Then, on moral grounds, it is encouraging these young people to lie. They are taken into the Army, and the only reply I have ever heard in this House, and the only reply we shall probably get to-day, is that when they join the Army the War Office is put to certain costs for training, and, therefore, it would not be fair to the War Office, after giving them a certain number of weeks or months of training, and supplying them with food, clothing and so on, that they should be let out. But is that any reasonable balance for permitting and encouraging this lying? Can anyone justify it on moral grounds? I venture to say that there will be no attempt to justify it on moral grounds from the Front Bench to-day, but I do hope that on moral grounds, and on grounds of equity and fairness between different classes in society, any boy who joins the Army under 18 years of age, provided that his parents make the application suggested in this Clause, the parents shall get the opportunity, which they ought to have, of bringing the lad home, and allowing him to grow up and be of some service to his parents at a time when they certainly need him most.

4.8 p.m.

Sir GERALD HURST

I hope that the War Office will resist this Clause. I spoke against a similar Clause on one of the previous occasions, and I would like to do so again to-day. In my submission, the hon. Members who spoke in support of the Clause have looked at the whole question from the wrong angle. They have looked at it entirely from the point of view of the parents who want contributions from the wages of their sons, and not from the point of view of the sons. It is really a question for the boys themselves and not so much for the parents, and this Clause enables any parent or guardian, possibly against the will of the young man who has enlisted, and in the absence of any; compassionate grounds, to obtain, as of right, his discharge from the Army. It is, as I say, against the interests of the son himself to substitute, as I suggest, in many cases an inferior life for a better. In 99 cases out of 100 a boy who wants to join the Army at 17 and take risks in doing so, is far more likely to get enjoyment out of Army life than from the scanty means of livelihood open in many parts of England to young men of the working classes. In 99 cases out of 100 there is no better life than Army life. In a very large percentage of cases the alternative in a poverty-stricken family at home offers utterly inferior amenities and pleasures. Instead of travel, adventure, health, happiness, open-air life and exercise, it means, in many cases, a life spent in and out of employment, a life where a man only casually and precariously makes any contribution to the home, and a life in many cases devoid of brightness.

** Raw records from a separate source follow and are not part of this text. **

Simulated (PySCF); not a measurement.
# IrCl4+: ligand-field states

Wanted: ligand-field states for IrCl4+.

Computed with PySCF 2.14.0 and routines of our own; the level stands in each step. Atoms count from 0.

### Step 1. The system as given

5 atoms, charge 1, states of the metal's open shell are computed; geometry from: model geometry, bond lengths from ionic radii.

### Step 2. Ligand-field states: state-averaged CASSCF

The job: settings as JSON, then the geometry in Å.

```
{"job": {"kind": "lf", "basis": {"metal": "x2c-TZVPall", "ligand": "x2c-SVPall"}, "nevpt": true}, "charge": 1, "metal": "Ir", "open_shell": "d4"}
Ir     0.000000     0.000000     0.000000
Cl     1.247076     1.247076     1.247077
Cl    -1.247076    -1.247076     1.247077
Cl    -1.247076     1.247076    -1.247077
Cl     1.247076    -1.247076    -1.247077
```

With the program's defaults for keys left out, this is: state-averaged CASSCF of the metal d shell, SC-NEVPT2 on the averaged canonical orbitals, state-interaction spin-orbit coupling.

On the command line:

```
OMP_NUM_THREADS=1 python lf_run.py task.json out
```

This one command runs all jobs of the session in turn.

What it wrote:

Anybody who is acquainted with industrial conditions in the world to-day knows how difficult it is for a boy to look forward to a useful and well-employed adult life. As an alternative to that you have a life which offers any number of advantages which appeal to young men—health, happiness and exercise combined with doing their duty, undergoing a very useful discipline and also equipping themselves for useful work in after life. In many cases Army life is the better, and, in my submission, to force against his will a young man who prefers the better life, and in the absence of compassionate grounds, to give up the life he prefers for the life he rejects, seems to be unconscionable, and not in his best interest. The hon. Members who spoke in favour of the Clause have emphasised that if these boys were compulsorily released from the Army they would be very useful to their parents. That does not at all follow. In many cases they might be a burden on their parents, particularly if they do not find employment. The chances of difficulty and trouble arising in the home in having unemployed young men there is very much greater than if they were in the Army, and even from a money point of view the position of the parents is less advantageous. And the dangers of home life are perhaps very much greater than in the Army. From the point of view of life itself, the dangers of death from shot and shell are less than from motors and motor cyclists, and the moral dangers are much less in the Army than in town life infested by Reds and Fascists.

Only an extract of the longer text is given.